Oil will take precedence over politics when Canada’s central bank considers next month whether to cut interest rates in the middle of an election campaign.
Prices for the nation’s biggest export are below $50 a barrel and about $20 less than the Bank of Canada assumed in July when Governor Stephen Poloz cut the benchmark rate for the second time this year, to 0.5 percent. If that persists it may add more slack to an economy Poloz has said will take almost two years to recover.
The rate decision set for Sept. 9 is the only one scheduled during the election campaign Prime Minister Stephen Harper began this month for the Oct. 19 vote. Swaps trading Thursday suggested about a 20 percent chance of a rate cut. Poloz may respond if there’s evidence of new damage from the swoon in oil, according to Mark Chandler, head of fixed-income strategy at Royal Bank of Canada’s RBC Capital Markets unit in Toronto.
“I don’t think you can rule it out,” he said by telephone of a possible September rate cut, “they would want to keep that option open.” The drop in oil, he said, puts policy makers “in a difficult position.”
The central bank moved interest rates during election campaigns in 2008, 2006 and 1997. “History shows that being in the midst of a federal election should not be a restraining factor,” Chandler said in a research note. Poloz has also made judgments this year that had political fallout, such as a July forecast showing two straight declines in quarterly output that some economists dub a technical recession.
Bank of Canada spokeswoman Louise Egan cited an April press conference that Poloz gave when asked Thursday about the campaign and rate decisions. “We have a job to do and we can go about that job independent of what’s going on with the government,” the governor said at the time.
Harper has staked part of his re-election bid on sound economic management including tax cuts and gains in the labor and housing markets. Polls suggest a three-way race between Harper’s Conservatives, Tom Mulcair’s New Democratic Party and Justin Trudeau’s Liberals, with the opposition leaders saying the shrinking economy suggests mismanagement.
Voters decide about the economy and who should run it based more on their own situation than on messages from the central bank or other agencies, according to Bruce Anderson, chairman of polling firm Abacus Data.
“A little bit more up or down isn’t going to dramatically alter the political consequences,” he said by telephone. Abacus published a poll Thursday showing sharply weakened perceptions of the economy, with 55 percent of respondents describing it as being in a “mild recession.”
Poloz declined to comment at a July 15 press conference on whether Canada had suffered a recession or if fiscal stimulus was needed. His July rate cut followed a January reduction taken on early evidence that cheaper crude would trigger a drop in energy investment. Since then companies from Suncor Energy Inc. to Trican Well Service Ltd. have scaled back operations.
The fresh decline in oil prices “does put some pressure on the bank to address it” in the next rate decision, said Randall Bartlett, senior economist at Toronto-Dominion Bank. At the same time, energy companies have likely made the biggest cuts already, meaning “the situation for the bank isn’t nearly as dire as it was in January or in July.”

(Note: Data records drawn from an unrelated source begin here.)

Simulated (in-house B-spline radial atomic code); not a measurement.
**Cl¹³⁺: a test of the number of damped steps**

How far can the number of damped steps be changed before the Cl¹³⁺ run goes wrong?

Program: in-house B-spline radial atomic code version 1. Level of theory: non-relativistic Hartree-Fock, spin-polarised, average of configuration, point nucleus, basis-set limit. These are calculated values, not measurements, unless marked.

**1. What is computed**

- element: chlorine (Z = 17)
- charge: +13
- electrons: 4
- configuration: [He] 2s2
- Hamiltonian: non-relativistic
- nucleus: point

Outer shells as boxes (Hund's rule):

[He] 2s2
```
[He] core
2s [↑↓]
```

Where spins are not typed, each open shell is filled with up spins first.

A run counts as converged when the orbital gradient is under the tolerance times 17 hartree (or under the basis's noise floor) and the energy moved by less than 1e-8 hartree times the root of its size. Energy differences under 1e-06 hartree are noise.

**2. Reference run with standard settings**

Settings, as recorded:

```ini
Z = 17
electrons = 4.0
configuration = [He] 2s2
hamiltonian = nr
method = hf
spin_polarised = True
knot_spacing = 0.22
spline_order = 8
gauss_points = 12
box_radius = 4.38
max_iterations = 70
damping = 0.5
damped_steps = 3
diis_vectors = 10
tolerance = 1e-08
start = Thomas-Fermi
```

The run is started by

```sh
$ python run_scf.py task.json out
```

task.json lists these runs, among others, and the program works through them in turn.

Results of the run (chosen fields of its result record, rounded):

The world’s 11th largest economy is also being helped by a Canadian dollar that fell this month to the lowest since 2004 and on Thursday afternoon was about C$1.31 per U.S. dollar. There’s one other way it’s worth waiting for a rebound: the U.S. Federal Reserve is signaling it will tighten, which Poloz has called a sign of whether Canada can ride a U.S. recovery.
“He is going to skip the next meeting,” said Luc Vallee, chief strategist at Laurentian Bank Securities in Montreal. “This is a safer place both in terms of economic information and in terms of not having to deal with controversy.”
None of the 20 economists surveyed by Bloomberg are predicting a rate cut through the end of September. However no economist predicted the January cut, suggesting Poloz won’t be deterred from action if he sees another slump, according to Jimmy Jean, a strategist in the fixed-income group at Desjardins Capital Markets.
“He wouldn’t let himself be influenced by the fact that there is an election campaign going on,” Jean said from Montreal. “He’s shown he can be fairly independent of either political considerations or what the market thinks.”
There is more prospect for a rate cut at the October meeting, which falls two days after the election, economists said. Investors are also looking to the fall, with swaps trading suggesting about a 50 percent chance of a rate cut on Oct. 21. That meeting also coincides with a new Monetary Policy Report and revised growth projection, just as the moves in January and July did.
“They have been reluctant to move in between,” those reports, Chandler said. “I don’t think, based on what history has told us, that it’s the campaign itself that will matter.”